Translating the World’s Languages

Translating the World’s Languages

Chris Callison-Burch, right, works at the intersection of linguistics and artificial intelligence.

By Jessica Stein Diamond

Chris Callison-Burch first wondered how computers could be used to translate languages as a high school freshman while tinkering with his first computer and reading science fiction. Classics such as The Hitchhiker’s Guide to the Galaxy featured creative linguistic plot devices like “Babel fish,” which when stuffed in an ear allowed instant comprehension of any language.

“Opening up communication between all people is still really my goal,” says Callison-Burch, laughing at the improbable scope of his now decades-long ambition, which he’s uniquely equipped to pursue.

OVERCOMING OBSTACLES

Known for his knack for addressing bottlenecks and obstacles to advance computerized translation performance, Callison-Burch works at the intersection of linguistics and the computer science field of machine learning, using artificial intelligence to automatically learn from experience. An associate professor in Computer and Information Science, Callison-Burch similarly strives to lower barriers to entry for students interested in computer science and to research topics that benefit human welfare and dignity.
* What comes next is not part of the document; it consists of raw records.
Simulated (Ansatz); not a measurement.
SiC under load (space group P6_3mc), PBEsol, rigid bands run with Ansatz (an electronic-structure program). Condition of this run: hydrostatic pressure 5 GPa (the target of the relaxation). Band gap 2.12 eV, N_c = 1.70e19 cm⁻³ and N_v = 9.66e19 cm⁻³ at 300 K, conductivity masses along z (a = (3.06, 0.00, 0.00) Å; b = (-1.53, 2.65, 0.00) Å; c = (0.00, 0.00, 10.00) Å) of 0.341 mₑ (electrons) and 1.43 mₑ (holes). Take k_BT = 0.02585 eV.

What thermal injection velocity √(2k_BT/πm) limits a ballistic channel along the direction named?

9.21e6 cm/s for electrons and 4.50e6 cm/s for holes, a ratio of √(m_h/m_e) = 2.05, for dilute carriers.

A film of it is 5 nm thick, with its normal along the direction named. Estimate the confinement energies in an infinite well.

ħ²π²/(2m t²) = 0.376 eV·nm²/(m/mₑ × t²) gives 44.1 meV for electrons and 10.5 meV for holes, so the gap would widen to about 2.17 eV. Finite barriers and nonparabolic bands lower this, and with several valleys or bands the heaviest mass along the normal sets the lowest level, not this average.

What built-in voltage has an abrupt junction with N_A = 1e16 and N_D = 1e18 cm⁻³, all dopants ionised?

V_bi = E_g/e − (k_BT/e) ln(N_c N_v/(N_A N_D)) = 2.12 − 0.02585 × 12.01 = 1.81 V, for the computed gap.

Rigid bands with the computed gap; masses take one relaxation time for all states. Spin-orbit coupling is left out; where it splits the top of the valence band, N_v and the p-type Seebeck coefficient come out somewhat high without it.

“What drew me to the field of computational linguistics was that if you could make this technology work, then the value in terms of society, economics, culture and understanding would be huge,” he says, noting real-time translation’s value for global security, commerce and disaster recovery. For example, many people affected by Haiti’s 2010 earthquake texted requests for help in Haitian Creole, yet because so few first responders knew the language, critically needed assistance was delayed and thousands of people ultimately died.

“My research is guided by trying to address languages that haven’t yet made it into Google Translate,” Callison-Burch says. His research group has developed novel cost- and time-saving methods to translate languages using crowdsourcing and images, breakthroughs first published in 2011 and 2018, respectively. These methods offer great promise for generating translations beyond the current set of 100 languages on Google Translate, potentially expanding to even more of the world’s known 7,000-plus languages.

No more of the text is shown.